Boehner Has Invited an Anarchist to Address Congress

It Is God's Creation

It Is God’s Creation

“Instead of listening to people, the president is standing with a bunch of left-fringe extremists and anarchists,” Boehner told reporters Wednesday. Boehner’s comments really chapped my grits. I oppose the XL pipeline on religious and environmental grounds.

I really took exception to being called an “anarchist.” I am not proposing the overthrow of government or anything like that. I am simply saying that we do not have hegemony over God’s creation. I also know that, if we mine and use up all the fossil fuel still unmined, we will self-destruct. The environment cannot handle all the carbon dioxide that will be produced by such wanton and reckless choices.

But, my anam caras came to the rescue. We are celebrating the one hundredth anniversary of the birth of Thomas Merton. I reread his introduction to The Wisdom of the Desert and there it was:

The flight of these men to the desert was neither purely negative nor purely individualistic. They were not rebels against society. True, they were in a certain sense “anarchists,” and it will do no harm to think of them in that light. They were men who did not believe in letting themselves be passively guided and ruled by a decadent state, and who believed that there was a way of getting along without slavish dependence on accepted, conventional values. (Merton, Thomas (1970-01-17). The Wisdom of the Desert (New Directions) (pp. 4-5). New Directions. Kindle Edition.)

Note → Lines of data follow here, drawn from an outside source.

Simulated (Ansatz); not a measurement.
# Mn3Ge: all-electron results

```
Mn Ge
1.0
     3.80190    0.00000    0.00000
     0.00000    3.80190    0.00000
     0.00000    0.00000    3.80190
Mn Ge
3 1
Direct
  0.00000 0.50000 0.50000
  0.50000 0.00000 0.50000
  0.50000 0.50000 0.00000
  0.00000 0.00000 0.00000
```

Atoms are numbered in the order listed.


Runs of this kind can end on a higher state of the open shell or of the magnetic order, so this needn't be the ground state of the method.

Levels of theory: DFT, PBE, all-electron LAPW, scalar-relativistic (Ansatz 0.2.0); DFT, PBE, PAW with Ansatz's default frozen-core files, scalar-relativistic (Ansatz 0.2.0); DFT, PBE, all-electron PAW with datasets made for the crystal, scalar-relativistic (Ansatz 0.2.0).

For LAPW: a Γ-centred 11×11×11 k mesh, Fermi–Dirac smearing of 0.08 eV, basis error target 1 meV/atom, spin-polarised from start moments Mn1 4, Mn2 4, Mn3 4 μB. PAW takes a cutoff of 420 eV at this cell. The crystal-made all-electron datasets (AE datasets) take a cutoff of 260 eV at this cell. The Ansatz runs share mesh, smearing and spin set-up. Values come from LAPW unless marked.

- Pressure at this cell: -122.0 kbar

If refusing to support an effort to build a pipeline for low grade crude across the country and important aquifers is anarchy, then count me in. I am an anarchist. I refused to stand by and remain speechless while greedy multinationals mine our future right out from under us. The greedy bastards will be long gone when their progeny is choking for breath in a carbon dioxide saturated atmosphere.

I am in good company. St. Francis would be an anarchist. His namesake and my second anam cara, Pope Francis, is an anarchist because he has implored us to care for creation. Responding to a question from Gerry O’Connell of America Magazine during a press conference on his flight to Manila, the Pope said:

Thank you Gerry! The first question: you have used a word that frees me, the precision “mostly.” I don’t know if all, but “mostly,” for the greater part, it is man who gives a slap to nature continually, and we have to some degree become the owners of nature, of sister earth, of mother earth. I recall, and you have heard, what an old peasant once told me: God always forgives, we men forgive sometimes, but nature never forgives. If you give her a slap, she will give you one. I believe that we have exploited nature too much, deforestation, for example. I recall Aparecida, at that time I did not understand well this problem and when I heard the Brazilian bishops speak of the deforestation of the Amazonia, I ended up understanding well. Amazonia are the lungs of the world. Then five years ago, together with a commission for human rights, I made an appeal to the Supreme Court of Argentina to stop, at least temporarily, a terrible deforestation in a zone of Argentina, Tartagal, north of Salta. That’s one thing. Then there is the monoculture in agriculture. The peasants know that if you made a cultivation of corn three years in a row then you have to stop and do another (kind of) cultivation for one or two years to nitrogenize ( I don’t know the word exactly, ‘nitrogenizar’ we say in Spanish) the land so that it grows. Among us (in Argentina) there is cultivation of soya, and they make soya until the land is exhausted. Not all do this, it’s an example, and there are many more. (http://americamagazine.org/content/dispatches/full-text-english-popes-press-conference-flight-colombo-manila)

The Pope added that he believes that humans have gone too far in their exploitation of the environment. The Pope will be completing his encyclical on the care for creation in March.

Mr. Boehner has invited an anarchist to address a joint session of Congress. Congress had better buckle their seat belts because Francis will pull no punches on the environment or any other issue. He lives and preaches the Gospel. How is the tanned, red-eyed Speaker of the House going to react when Francis makes his speech?